The Indian rupee hit an all-time low against the U.S. dollar on Wednesday as a surge in oil prices and heightening worries over the Iran conflict prompted significant foreign capital outflows from Indian markets.
The USD/INR exchange rate - which measures how many rupees are needed to buy one U.S. dollar - climbed to a record high of 96.8650 rupees, marking the seventh consecutive session in which the pair set a fresh record.
Market participants pointed to a spike in global oil prices this week as a primary source of pressure on the currency. The increase in crude came as the standoff between the U.S. and Iran in the Strait of Hormuz showed few signs of abating, even though officials in Washington indicated there had been some progress in negotiations.
Although oil prices eased somewhat on Wednesday, crude remained more than 50% above late-February levels. That jump in energy costs has been particularly detrimental for India, which imports over 80% of its crude oil requirements, leaving the rupee vulnerable to swings in global oil markets.
The currency has weakened by roughly 6% since the outbreak of the conflict, placing it among the weakest performers in Asia over the period.
Concerns about the conflict's inflationary effects and the economic uncertainty it has generated have also weighed on broader Indian capital markets. Government data show foreign investors have withdrawn between $22 billion and $25 billion from Indian equities and bond markets since late-February.
These outflows have unfolded alongside a wider selloff in global bond markets. In the United States, Treasury yields rose to multi-year highs in May, reflecting a broader repricing across fixed-income markets that has coincided with investor risk aversion.
Key points
- USD/INR hit a record high of 96.8650 rupees, the seventh straight session of new highs.
- Oil prices spiked this week amid a U.S.-Iran deadlock in the Strait of Hormuz and, despite a partial cooling, remain over 50% higher than in late-February.

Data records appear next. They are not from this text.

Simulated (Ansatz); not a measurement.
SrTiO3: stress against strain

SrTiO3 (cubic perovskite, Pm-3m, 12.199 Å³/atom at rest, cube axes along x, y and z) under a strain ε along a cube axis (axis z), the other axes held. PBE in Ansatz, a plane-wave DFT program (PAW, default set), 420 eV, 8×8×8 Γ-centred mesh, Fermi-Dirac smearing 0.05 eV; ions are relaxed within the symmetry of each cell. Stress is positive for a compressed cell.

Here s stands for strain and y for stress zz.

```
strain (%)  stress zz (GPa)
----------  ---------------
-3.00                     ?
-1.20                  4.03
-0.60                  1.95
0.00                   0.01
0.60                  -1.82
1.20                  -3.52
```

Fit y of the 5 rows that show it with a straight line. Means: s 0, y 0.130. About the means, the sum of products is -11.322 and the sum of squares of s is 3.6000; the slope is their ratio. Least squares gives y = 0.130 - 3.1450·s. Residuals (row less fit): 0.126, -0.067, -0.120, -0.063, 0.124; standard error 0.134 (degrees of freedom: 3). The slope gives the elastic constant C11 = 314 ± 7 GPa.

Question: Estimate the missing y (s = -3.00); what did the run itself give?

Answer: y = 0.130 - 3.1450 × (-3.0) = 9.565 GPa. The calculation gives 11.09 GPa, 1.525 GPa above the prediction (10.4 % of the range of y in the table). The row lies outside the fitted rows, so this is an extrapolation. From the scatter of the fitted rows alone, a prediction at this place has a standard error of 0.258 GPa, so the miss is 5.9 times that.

- Foreign investors have withdrawn between $22 billion and $25 billion from Indian stocks and bonds since late-February, according to government data.
Risks and uncertainties
- Persistently high oil prices - which are inflationary for India due to its dependence on oil imports - could further weaken the rupee and pressure domestic inflation.
- Continued capital outflows from foreign investors could amplify volatility in Indian equity and bond markets.
- Escalation or prolonged tension in the Strait of Hormuz could sustain or increase risk premia in global markets, extending pressure on currencies like the rupee.